In my former life as an amateur actor, I had a small role in "Salomé." I think my character was called "2nd soldier." Most of my lines were repetitions of "The tetrarch has a somber look." -- "Yes, he has a somber look."

Though the play was supposed to be serious, there where times when it was hard to keep from laughing.


Post - Top - Home - Printer Friendly - Translate

Subject: RE: Oscar Wilde
From: Mickey191
Date: 30 Nov 00 - 11:35 PM

"Puritanism: The haunting fear that somewhere, someone is having a good time."If they'd only let him alone.


Post - Top - Home - Printer Friendly - Translate

Subject: RE: Oscar Wilde
From: GUEST,D_hand
Date: 01 Dec 00 - 06:21 AM

my favorite wilde quote is: 'When God wishes to punish us He answers our prayers' Meaning of course that we don't know what's good for us !!


Post - Top - Home - Printer Friendly - Translate

Subject: RE: Oscar Wilde
From: LR Mole
Date: 01 Dec 00 - 08:29 AM

From Dorothy Parker:" If, with the literate, I am/ Impelled to try an epigram,/ I never seek to take the credit;/We all assume that Oscar said it." (Our Dottie:now, there's a woman who should be sung!)

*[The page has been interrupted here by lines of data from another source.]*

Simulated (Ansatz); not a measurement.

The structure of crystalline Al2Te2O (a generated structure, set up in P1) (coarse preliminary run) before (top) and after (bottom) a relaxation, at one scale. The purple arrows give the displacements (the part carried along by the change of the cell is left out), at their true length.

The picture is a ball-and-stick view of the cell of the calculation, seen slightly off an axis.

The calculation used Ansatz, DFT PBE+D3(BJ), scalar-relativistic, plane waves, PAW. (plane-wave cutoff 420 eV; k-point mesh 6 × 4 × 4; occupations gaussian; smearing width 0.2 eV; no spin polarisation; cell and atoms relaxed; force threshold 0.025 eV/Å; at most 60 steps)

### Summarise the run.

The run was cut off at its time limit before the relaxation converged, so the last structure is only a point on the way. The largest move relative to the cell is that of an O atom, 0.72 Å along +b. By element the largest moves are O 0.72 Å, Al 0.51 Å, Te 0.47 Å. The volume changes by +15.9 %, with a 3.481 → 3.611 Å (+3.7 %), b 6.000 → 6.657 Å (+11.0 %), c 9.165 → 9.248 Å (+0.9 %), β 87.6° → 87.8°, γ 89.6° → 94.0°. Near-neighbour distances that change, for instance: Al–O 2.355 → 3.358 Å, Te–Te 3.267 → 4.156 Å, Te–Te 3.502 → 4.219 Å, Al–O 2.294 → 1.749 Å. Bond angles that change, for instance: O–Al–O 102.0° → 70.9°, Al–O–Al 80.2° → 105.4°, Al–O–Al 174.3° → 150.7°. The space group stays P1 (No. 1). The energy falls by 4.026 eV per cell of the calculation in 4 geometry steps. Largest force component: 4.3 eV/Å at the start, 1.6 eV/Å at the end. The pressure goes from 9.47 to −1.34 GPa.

Post - Top - Home - Printer Friendly - Translate

Subject: RE: Oscar Wilde
From: GUEST
Date: 01 Dec 00 - 09:15 AM

Edith Evans' role as Lady Bracknell in the 1952 movie "The Importance of Being Earnest" and her marvellous "A Handbag" will never be bettered. Wilde, I think would have been most impressed. Incidentally, Michael MacLiamoir did a one man show some years ago called "The Importance of Being Oscar." I recall him talking about the show and other Wildean matters on television. Most funnny was the bit where he told of his father trying to explain to him of Wilde's homosexuality. M


Post - Top - Home - Printer Friendly - Translate

Subject: RE: Oscar Wilde
From: Liz the Squeak
Date: 01 Dec 00 - 09:20 AM

Let's hear it for JtB's dripping head - I loved that picture as a child and still do! I must confess to a liking for 'How Arthur quested for the dragon' because a) it's a bloody fine drawing, b) there's a big dragon in it, and c) there's a big willy that got past the censors!!

LTS


Post - Top - Home - Printer Friendly - Translate

Subject: RE: Oscar Wilde
From: Peter K (Fionn)
Date: 01 Dec 00 - 11:32 AM

For me he's the author of The Soul of Man under Socialism and for my 8-yr-old daughter he's the writer of favourite stories such as The Happy Prince and The Canterville Ghost.

Fiolar, as the only person I know who can recite the Ballad of Reading Gaol (sic) from memory, I am sorry to say that it is just about the least impressive thing he ever wrote; not a patch on his early poems(eg Requiescat) and certainly not in the same league as the plays.

He wrote the ballad more or less to order. A leading prison reformer, aware that the educated people of those days had virtually no first-hand knowledge of life inside, had urged him to publish his impressions. Oscar left prison apparently intending to campaign for reform. But apart from the ballad, his only other initiative was a letter to the News Chronicle, written in defence of a warder dismissed for giving a biscuit to an ill child jailed for stealing a rabbit.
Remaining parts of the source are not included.